Alec Baldwin says he didn’t pull the trigger in Rust shooting

Baldwin says he did not fire the gun that killed Halyna Hutchins in preview for actor’s first on-camera interview since tragedy


Alec Baldwin says he did not pull the trigger on the gun that accidentally killed cinematographer Halyna Hutchins on the set of the movie Rust in October.

Hutchins, 42, was killed, and director Joel Souza, 48, injured when the gun Baldwin was holding went off during rehearsals for the western on a ranch outside of Santa Fe, New Mexico – a rare filming fatality that sent shockwaves through Hollywood and has forced a reckoning on the use of weapons on set and cutting corners on production safety.

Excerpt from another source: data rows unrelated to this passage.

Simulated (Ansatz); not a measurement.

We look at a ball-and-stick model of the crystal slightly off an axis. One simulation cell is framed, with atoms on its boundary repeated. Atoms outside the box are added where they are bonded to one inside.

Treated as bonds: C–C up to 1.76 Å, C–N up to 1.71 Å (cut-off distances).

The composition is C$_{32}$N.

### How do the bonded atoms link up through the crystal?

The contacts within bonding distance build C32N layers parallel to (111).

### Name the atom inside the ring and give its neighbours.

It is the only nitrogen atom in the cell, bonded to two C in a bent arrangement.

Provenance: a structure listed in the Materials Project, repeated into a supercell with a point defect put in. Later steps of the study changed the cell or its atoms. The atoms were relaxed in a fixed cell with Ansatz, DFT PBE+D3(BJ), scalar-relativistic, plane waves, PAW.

Related: Alec Baldwin shooting: investigators track source of live ammunition on Rust set

In a promo for the ABC interview, Baldwin’s first since the tragedy, George Stephanopoulos is shown asking the actor to confirm that it wasn’t in the script for the trigger to be pulled. “Well, the trigger wasn’t pulled. I didn’t pull the trigger,” Baldwin says. Stephanopoulos confirms, “So you never pulled the trigger?” to which Baldwin answers, “No, no, no, no. I would never point a gun at anyone and pull a trigger at them. Never.”

Stephanopoulos, in an appearance on Wednesday morning on Good Morning America, described the 80-minute sit-down as “raw” and “intense”.

The journalist described Baldwin, 63, as “devastated” yet “very candid” and “forthcoming”. The actor “answered every question” and discussed Hutchins, meeting with her family, and his account of what happened on set that day. “I have to tell you, I was surprised in many places over the course of that hour and 20 minutes we sat down yesterday,” Stephanopoulos said.

“I’ve done thousands of interviews in the last 20 years at ABC,” he said. “This was the most intense I’ve ever experienced.”

The Sante Fe county sheriff’s office is investigating the shooting, largely focused on how live rounds, which are banned on set, came to be in the gun held by Baldwin.

According to reports, Baldwin believed the gun was empty. He had been handed the weapon by assistant director Dave Halls, who allegedly called “cold gun” as he passed it over. Weapons on set, including the gun given to Hall, were handled by 24-year-old Hannah Gutierrez Reed, a head armorer juggling her second ever feature gig handling weapons with the job of key props assistant.

Asked how he thinks a live bullet got in the gun, which was supposed to be loaded with blanks or dummy rounds, Baldwin said he had “no idea”.

Baldwin also answered Stephanopoulos unequivocally that the accidental shooting was the worst thing that’s ever happened to him: “Yep … yeah, because I think back and I think of ‘what could I have done?’”

An attorney for Halls told ABC News on Thursday morning that her client has maintained that Baldwin did not pull the trigger, and thinks the accident was a “misfire”.

“The entire time Baldwin had his finger outside the trigger guard, parallel to the barrel,” Halls’s attorney, Lisa Torraco, told Good Morning America’s Kaylee Hartung. “[Halls] told me since day one he thought it was a misfire.”

According to an affidavit for a search warrant filed by the sheriff’s office on 22 October, Halls told investigators he did not know there were live rounds in the Colt .45 revolver before he gave it to Baldwin.

An attorney for Gutierrez Reed said the week after the shooting that the armorer had “no idea” how live rounds became present on the set, and blamed producers for an “unsafe” workplace.

The special, Alec Baldwin Unscripted, will air in the US on ABC on Thursday at 8pm ET, and will be available later on Hulu.